So Why do we feel envy?
Envy is like most of our other emotions, it comes from within and causes lot of unhappiness and resentment. It’s important to remember, though, that you don’t feel envy when as much when someone achieves great success in a different life pursuit. But you feel envy when someone who is of roughly the same background, abilities, age, location, life situation or achieves something similar to your goal in your field of choice. When you compare yourself to others, you mostly compare in extrinsic qualities or things like fame, status or wealth rather than intrinsic values like meaning or purpose. This is the reason, your initial response will often be one of envy when you compare. Being surpassed by another’s ability makes you feel insecure about your concept of who you are.
Also, when you are constantly exposed to stories of success which makes them seem so close within your reach. This makes you crave for the same opportunities and achievement they appear to have. Feelings of envy also arise when someone achieves something that you have always wanted to achieve, or when someone you don’t like succeeds or when someone manages to get something and you think that he or she doesn’t deserve it.

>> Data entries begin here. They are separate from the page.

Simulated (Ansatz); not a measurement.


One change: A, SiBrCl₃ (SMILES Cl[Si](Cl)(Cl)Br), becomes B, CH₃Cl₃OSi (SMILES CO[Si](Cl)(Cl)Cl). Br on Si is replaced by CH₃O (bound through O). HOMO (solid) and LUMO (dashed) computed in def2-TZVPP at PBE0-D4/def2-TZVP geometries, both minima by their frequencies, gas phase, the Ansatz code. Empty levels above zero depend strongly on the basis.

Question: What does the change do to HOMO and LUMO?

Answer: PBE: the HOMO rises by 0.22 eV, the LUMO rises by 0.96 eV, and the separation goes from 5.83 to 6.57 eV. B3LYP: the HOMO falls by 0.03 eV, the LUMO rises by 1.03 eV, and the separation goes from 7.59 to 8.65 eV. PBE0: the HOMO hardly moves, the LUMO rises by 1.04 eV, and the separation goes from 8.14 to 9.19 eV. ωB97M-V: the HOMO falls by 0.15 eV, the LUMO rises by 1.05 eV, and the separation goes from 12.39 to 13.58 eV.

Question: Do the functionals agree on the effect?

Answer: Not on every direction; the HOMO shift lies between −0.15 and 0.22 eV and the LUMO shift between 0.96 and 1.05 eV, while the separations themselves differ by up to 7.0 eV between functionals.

Why is envy harmful to your productivity?
“Our envy always lasts longer than the happiness of those we envy.” – Franois de la Rochefoucauld
Even though enviousness makes you lead your life in constant hope to have more. It can never lead to better outcomes like the way you can with intrinsic motivation.
Envying others and worrying about others’ successes will make you blind to your own potential, strengths and to the weaknesses of rivals. Sometimes, we make ourselves feel better by belittling the accomplishments of the person we resent and tend to distance and disconnect ourselves. Such envious emotions leads to missed opportunities, unproductive behaviour and professional inefficiency. Ignoring other people’s ideas or dismissing the value of others’ qualities due to envy makes it difficult for you to learn and collaborate.
Envy also increases your insecurity, self-doubt, and lowers your self-esteem. Most of all, when you become so fixated on envy, you start to neglect or sabotage your own efforts or performance. When others successes bother you, you become ruminative and lose focus on your priorities. Envy interferes with your ability to think and act and instead of working on attaining what is important to you, it focuses your energy on what you lack.
Envious feelings are difficult to manage if you try to conceal and deny as the repressed feelings inevitably surface. Also with envy, the gap is between what you have and what the other person has or it may be that the other has something you want to have but don’t have thereby making you feel of inferior.
So, How to deal with your envy constructively?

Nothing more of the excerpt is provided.